New partnership looks to keep emergency shelter open in the Battlefords

The Lighthouse board promised to develop a plan to avoid future risk of the shelter closing.

A new partnership between the Battleford Agency Tribal Council (BATC), the Métis Nation of Saskatchewan (MN–S), the City of North Battleford and the Lighthouse Supported Living Centre is looking to keep an emergency homeless shelter open in the Battlefords.

The Lighthouse has agreed to lease the shelter in North Battleford to the Battleford Agency Tribal Council (BATC). The BATC plans to operate the shelter over the next six months while working to become a more “community-based” organization and develop programming.

“The City of North Battleford is very thankful for our community-minded partners that have worked together to develop an innovative approach to continue this needed service for the homeless in the Battlefords,” North Battleford Mayor David Gillan said.

The BATC is taking over the operations at the shelter with a focus on community programming, outreach, partnerships, and improving day-to-day operation at the shelter.

The BATC has helped fund the Lighthouse for more than a decade, and said that it “makes sense” for them to lead the new approach to address homelessness in the Battlefords.

“It is with pride that we have worked with our Elders to create a new name, ‘Miywasin Kikinaw – a beautiful place,” Battleford Agency Tribal Council Chiefs said in a written statement.  

“It is our hope to work with clients on a case-by-case basis, while focusing on health, wellness, and future transitioning.”

The Lighthouse board promised to evaluate programming, improve reporting and transparency practices and to develop a plan to avoid future risk of the shelter closing. 

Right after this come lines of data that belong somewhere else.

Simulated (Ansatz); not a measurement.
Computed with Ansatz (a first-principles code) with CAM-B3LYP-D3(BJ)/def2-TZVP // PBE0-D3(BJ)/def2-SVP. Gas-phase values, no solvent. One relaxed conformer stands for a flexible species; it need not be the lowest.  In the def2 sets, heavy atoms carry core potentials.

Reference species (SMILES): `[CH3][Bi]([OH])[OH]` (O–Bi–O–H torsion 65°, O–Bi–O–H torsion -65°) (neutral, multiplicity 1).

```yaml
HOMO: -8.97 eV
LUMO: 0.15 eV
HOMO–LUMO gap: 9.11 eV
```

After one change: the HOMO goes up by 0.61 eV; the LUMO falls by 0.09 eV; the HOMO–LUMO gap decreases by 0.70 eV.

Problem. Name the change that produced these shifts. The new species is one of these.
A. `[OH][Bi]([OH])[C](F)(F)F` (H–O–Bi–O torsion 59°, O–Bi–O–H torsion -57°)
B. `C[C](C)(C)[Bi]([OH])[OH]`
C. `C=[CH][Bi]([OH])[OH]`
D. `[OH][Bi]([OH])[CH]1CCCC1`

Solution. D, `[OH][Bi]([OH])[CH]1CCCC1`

“Building strong partnerships within the community is essential to ensure the needs are being properly served,” Lighthouse Board Chair Jerome Hepfner said.

“We are committed to evolving the services to support the Battlefords and surrounding area in the best way possible through these partnerships.”

In March, the Lighthouse didn’t qualify for homelessness funding and was at risk of closing its North Battleford shelter. The Metis Nation of Saskatchewan (MN–S) stepped in to fund those services, allowing the Lighthouse to remain open until the end of September. 

“Homelessness prevention cannot be done successfully by one operator from outside the community,” MN–S Minister of Housing Ryan Carriere said.

“A community-based partnership approach is more effective in achieving our goal of eliminating homelessness.”

A community impact meeting will be held in the coming weeks between housing and community service providers to understand what programs the Lighthouse may have to suspend. The meeting will also help find ways to fill any “gaps” to service in the Battlefords area resulting from the transition.

“This meeting is to make sure the community is aware of challenges and the temporary change,  MN–S Director of Housing Christena Konrad said. 

“It will allow all community partners to work together and fill gaps that may remain from the transition. The meeting will also uncover duplication of services or identify programming that has a low impact on the community overall.”